I ran across this teaser at the New Urban News:
British anti-urbanism study debunked
A British study claiming that new urban design encourages crime has fallen victim to its own false premises. In October, Randal O'Toole, organizer of a campaign against smart growth and New Urbanism in the US, circulated a study by a police officer in Bedfordshire, England, alleging that new urban design techniques make communities more vulnerable to crimes such as burglary and car theft. Closer inspection reveals, however, that the English study was not based on new urban communities at all, but on developments containing design features that new urbanists commonly reject.
As I had posted on this particular British study myself, I was curious at the reverberations.
Subsequent to my own posts, I had run across an article by dogmatic anti-urban Randall O'Toole --- New Urbanism Promotes Crime -- at Reason Public Policy Institute. So today, after seeing the New Urban News page I went back to check to see if any of the proponents of this bizarre view of New Urbanism had taken cognizance of the criticisms. Alas, O'Toole's piece is still up. I was surprised, disappointed. O'Toole's post, based as it is on a flawed British study, should have been taken down quite a while ago.
Or, in the alternative, Reason should ask O'Toole to respond to the criticisms. See Crooked Timber: Crime and the new urbanism and Crooked Timber: New urbanism and crime ...probably lots more places.
It seems to me O'Toole and the British author of the underlying study should respond; the competency of their work is called into question.
(I mean there is no question in my mind. The underlying study is a mess. And O'Toole is both smart- and well-informed enough --- I met him in a taxi going from the old Denver airport to Boulder years ago --- to know better that to accept that British study as factually accurate in its depiction of New Urbanism. I also wrote to the British policeman back in November to alert him, as I thought fair, of my own crit of his "study" -- but the only response was silence, which is sometimes a tactically-wise response for a propagandist. The work is not what one hope for from a British policeman. I am trying to be polite. )
So far as I can see, the issue of New Urbanism being "crimogenic" is actually "bunkogenic."
UPDATE: I've had some useful email exchanges with some of the personally very pleasant RPPI folks and I start to see some of the problem: relativism.

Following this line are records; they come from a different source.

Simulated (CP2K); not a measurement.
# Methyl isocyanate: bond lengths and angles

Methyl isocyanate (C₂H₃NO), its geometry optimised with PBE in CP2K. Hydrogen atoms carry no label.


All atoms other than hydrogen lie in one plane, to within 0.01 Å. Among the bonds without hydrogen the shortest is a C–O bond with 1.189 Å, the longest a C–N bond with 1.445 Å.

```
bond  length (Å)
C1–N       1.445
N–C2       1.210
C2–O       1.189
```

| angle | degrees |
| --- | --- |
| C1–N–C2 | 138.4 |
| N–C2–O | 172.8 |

My criticism (and others' better informed than I) of the British police study and of O'Toole for using it is that it is in error -- errors of fact -- in its depiction of New Urbanism and it then bases its opinion on such false premises.
The sense I get is that RPPI is a big tent and makes room for lots of opinions and that O'Toole is simply stating his opinion as in (and I making up this quote to exagerate) "Oh well that is simply Randall's opinion. And of course as Derrida says politics and life is simply a matter of where one stands, how one is privileged. There are no real facts and O'Toole's opinion --- even if I personally thnk it's based on ignorance and cant -- is still a very valid opinion and we wouldn't dare take it down for fear of being accused of censorship." (That's my opinion, btw.)
Now that sentence above was NOT explicitly stated but it's the sense I got: Facts don't matter; opinions do. Oh! for conservatives who stand for traditional & fixed certainties such as accuracy counts.